Blown out by Notre Dame, Lincoln Riley says USC has "every opportunity we want is waiting" (Notre Dame)

They trailed for 56 minutes, 30 seconds.

They turned over the ball five times.

They gave up Notre Dame's first kickoff return for a touchdown in some two years.

And, ultimately, the previously undefeated and 10th-ranked USC Trojans were blasted by Marcus Freeman's Fighting Irish, 48-20, Saturday night inside Notre Dame Stadium.

While it perpetuated USC's cross-country losing skid to Notre Dame to six games and a dozen years -- No Trojans' wins in America's heartland since 2011 -- it also left second-year USC coach Lincoln Riley professing both his steadfast belief in the Trojans and that all their hopes and dreams remained in a season now with five games left.

"I still very much believe in this football team --- one-thousand percent," Riley told reporters postgame. "The good that you see from this football team is good enough to beat anybody, but we obviously know we've got to put it together and put it together quickly to get our best and to get it from all three sides and be able to rise together."

Riley shifted quickly to the Trojans's 4-0 start this season in PAC-12 play, and while his team earned those wins, it also revealed vulnerabilities.

USC led rebuilding Arizona State just 27-21 in the fourth quarter last month before it pulled away to win 42-28.

More recently, the Trojans logged back-to-back wins by a combined nine points against Colorado and Arizona -- teams also rebuilding that were not postseason factors a year ago.

The loss at Notre Dame not only was the worst of Riley's 86 games as a head coach but also marked USC's lowest offensive output -- just 302 yards -- in Riley's 21 games in Hollywood. Reigning Heisman Trophy-winning quarterback Caleb Williams was picked off three times and limited to just 199 passing yards by the Irish. 

"I reminded this team and will remind everybody, we're undefeated in this conference right now," Riley said. "We play in right now what I think is the best conference in college football, top to bottom, and every opportunity that we want is waiting for us."

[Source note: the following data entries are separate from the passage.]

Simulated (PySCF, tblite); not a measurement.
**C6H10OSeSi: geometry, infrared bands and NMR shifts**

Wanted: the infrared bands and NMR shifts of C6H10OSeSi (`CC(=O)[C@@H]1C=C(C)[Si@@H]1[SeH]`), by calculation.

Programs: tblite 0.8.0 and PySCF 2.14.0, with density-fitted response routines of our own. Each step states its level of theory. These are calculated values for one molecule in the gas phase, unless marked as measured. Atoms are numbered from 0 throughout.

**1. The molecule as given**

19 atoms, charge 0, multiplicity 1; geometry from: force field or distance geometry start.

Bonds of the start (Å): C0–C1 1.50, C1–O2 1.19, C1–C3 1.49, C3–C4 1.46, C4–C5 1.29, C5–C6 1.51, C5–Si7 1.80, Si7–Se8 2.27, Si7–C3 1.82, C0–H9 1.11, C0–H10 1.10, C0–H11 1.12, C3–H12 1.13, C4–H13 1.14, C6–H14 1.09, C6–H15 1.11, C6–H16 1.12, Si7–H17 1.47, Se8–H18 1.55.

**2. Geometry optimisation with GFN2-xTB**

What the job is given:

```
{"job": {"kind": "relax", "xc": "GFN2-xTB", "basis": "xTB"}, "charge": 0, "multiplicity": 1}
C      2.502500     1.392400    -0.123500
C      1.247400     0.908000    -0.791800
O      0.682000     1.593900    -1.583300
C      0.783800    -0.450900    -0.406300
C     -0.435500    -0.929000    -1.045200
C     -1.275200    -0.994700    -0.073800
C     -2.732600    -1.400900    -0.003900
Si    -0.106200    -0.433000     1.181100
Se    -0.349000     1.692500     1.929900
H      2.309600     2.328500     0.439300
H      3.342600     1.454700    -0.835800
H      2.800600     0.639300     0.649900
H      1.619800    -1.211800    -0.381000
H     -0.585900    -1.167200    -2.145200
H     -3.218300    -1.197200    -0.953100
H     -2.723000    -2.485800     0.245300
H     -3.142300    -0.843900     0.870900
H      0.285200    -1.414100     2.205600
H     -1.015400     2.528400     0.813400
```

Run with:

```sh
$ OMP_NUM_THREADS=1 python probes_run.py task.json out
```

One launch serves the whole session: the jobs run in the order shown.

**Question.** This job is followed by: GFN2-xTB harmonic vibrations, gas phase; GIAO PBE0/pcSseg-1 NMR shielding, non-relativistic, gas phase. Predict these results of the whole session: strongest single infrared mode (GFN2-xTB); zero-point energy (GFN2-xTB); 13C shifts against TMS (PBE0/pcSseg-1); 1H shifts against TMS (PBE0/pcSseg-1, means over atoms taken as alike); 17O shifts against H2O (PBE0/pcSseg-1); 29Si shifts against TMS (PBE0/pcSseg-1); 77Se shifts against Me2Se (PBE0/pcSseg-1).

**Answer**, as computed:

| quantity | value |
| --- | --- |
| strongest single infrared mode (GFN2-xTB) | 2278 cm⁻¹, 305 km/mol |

Also waiting for the Trojans? The remainder of the most daunting portion of their 2023 slate.

The Notre Dame rivalry tilt kicked off a stretch that saw USC set to face ranked teams in five of its final six games; the Trojans get three of those remaining four games against currently ranked opponents at home -- Utah, Washington and UCLA -- but travel next month to current No. 8 Oregon.